We wrote not too long ago about news publisher concerns over recent moves by Apple. Those include:
- Unequal application of requirements to pay what they consider a usurious fee of up to 30%, nicknamed the Apple Tax, if they want to sell subscriptions via Apple’s in-app purchase system.
- Stepped up enforcement of the requirements for selling subscriptions via App Store, which are listed in Section 3.1.1 of the App Store Review Guidelines.
- Changes to the iOS that would force users to opt back in to data sharing with publishers, even in the face of an ongoing relationship.
Publisher links hijacked
This month, Apple’s new iOS 14 and Mac OS Big Sur upgrades, now in public beta, also made headlines because Apple News+ will now bypass publisher Web sites. This comes at a time when the reputable rumour mill is running at full tilt about the likelihood that Apple Music, News+, TV+, Arcade, and iCloud becoming one giant bundle.

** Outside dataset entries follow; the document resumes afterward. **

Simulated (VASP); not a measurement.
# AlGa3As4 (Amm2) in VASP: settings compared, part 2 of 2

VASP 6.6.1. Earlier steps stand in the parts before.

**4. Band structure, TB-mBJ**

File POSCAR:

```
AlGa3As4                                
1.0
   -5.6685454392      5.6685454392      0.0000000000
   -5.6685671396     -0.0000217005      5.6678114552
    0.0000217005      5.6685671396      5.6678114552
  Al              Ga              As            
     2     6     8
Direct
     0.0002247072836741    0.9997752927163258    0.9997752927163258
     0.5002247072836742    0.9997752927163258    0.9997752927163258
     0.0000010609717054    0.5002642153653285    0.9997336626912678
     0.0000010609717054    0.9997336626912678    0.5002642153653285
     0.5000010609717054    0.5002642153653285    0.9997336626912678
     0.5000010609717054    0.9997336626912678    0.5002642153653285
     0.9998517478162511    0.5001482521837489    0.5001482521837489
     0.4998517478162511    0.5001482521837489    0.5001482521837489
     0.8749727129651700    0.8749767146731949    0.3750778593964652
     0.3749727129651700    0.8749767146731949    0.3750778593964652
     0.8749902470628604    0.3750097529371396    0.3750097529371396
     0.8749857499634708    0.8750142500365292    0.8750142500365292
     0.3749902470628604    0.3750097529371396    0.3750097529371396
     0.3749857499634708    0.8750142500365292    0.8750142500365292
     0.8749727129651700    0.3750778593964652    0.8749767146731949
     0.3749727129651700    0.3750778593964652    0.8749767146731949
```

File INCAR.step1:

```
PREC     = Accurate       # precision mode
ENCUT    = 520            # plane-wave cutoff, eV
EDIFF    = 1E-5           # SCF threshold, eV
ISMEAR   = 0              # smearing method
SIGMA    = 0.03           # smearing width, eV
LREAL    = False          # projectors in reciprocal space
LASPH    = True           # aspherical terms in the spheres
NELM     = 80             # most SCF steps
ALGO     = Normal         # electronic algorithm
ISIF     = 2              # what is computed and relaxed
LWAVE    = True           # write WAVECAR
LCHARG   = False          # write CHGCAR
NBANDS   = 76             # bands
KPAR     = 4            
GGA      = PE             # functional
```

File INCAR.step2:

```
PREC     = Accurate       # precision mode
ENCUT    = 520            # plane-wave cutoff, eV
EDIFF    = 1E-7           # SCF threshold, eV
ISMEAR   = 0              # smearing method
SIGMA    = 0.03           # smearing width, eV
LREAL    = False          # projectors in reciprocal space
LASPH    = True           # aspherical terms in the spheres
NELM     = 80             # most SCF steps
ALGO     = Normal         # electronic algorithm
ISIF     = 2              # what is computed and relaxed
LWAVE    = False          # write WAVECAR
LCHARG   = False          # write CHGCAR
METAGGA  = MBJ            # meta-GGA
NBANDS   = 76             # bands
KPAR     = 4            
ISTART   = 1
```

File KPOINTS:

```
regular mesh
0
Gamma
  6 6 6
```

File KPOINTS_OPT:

According to Digiday, “Under the changes [to MacOS and iOS], Apple News+ subscribers who are browsing the Web using Safari will be redirected into the Apple News+ app, rather than the participating Apple News+ publisher’s Web site.”
What’s New in Publishing also commented: “Not only does Apple’s traffic redirect reduce the ad revenue publishers make on their own sites, but it also renders readers invisible to most Web analytics tools. Apple is effectively scooping publisher’s audiences up into their own walled garden, and it’s not inconceivable that they would extend this to the wider News product.”
Quoting Corinne Podger, a media development consultant based in Australia, the article continues: “This could turn out to be a passion-kill for publishers considering joining News+. Moves like this send a discomfiting message at a time when publishers’ profit margins are under enormous pressure and when regulators are looking at forcing other Big Tech companies to increase financial support to the media rather than walking it back.”
Not everyone pays the same
In a letter to Apple’s CEO Tim Cook, Jason Kint, CEO of the U.S. news publisher trade association Digital Content Next, spoke to Apple’s inequitable treatment of news publishers, vis-à-vis Amazon in particular. The letter followed testimony about the App Store in recent antitrust hearings before the U.S. House Judiciary Antitrust Subcommittee, when Cook said Amazon’s arrangement and lower fees are available to “anyone meeting the conditions.”
“I am reaching out to you to better understand the conditions you mentioned in your July 29th remarks. … We would like to know what conditions our members — high-quality digital content companies — would need to meet in order to qualify for the arrangement Amazon is receiving for its Amazon Prime Video app in the Apple App Store.”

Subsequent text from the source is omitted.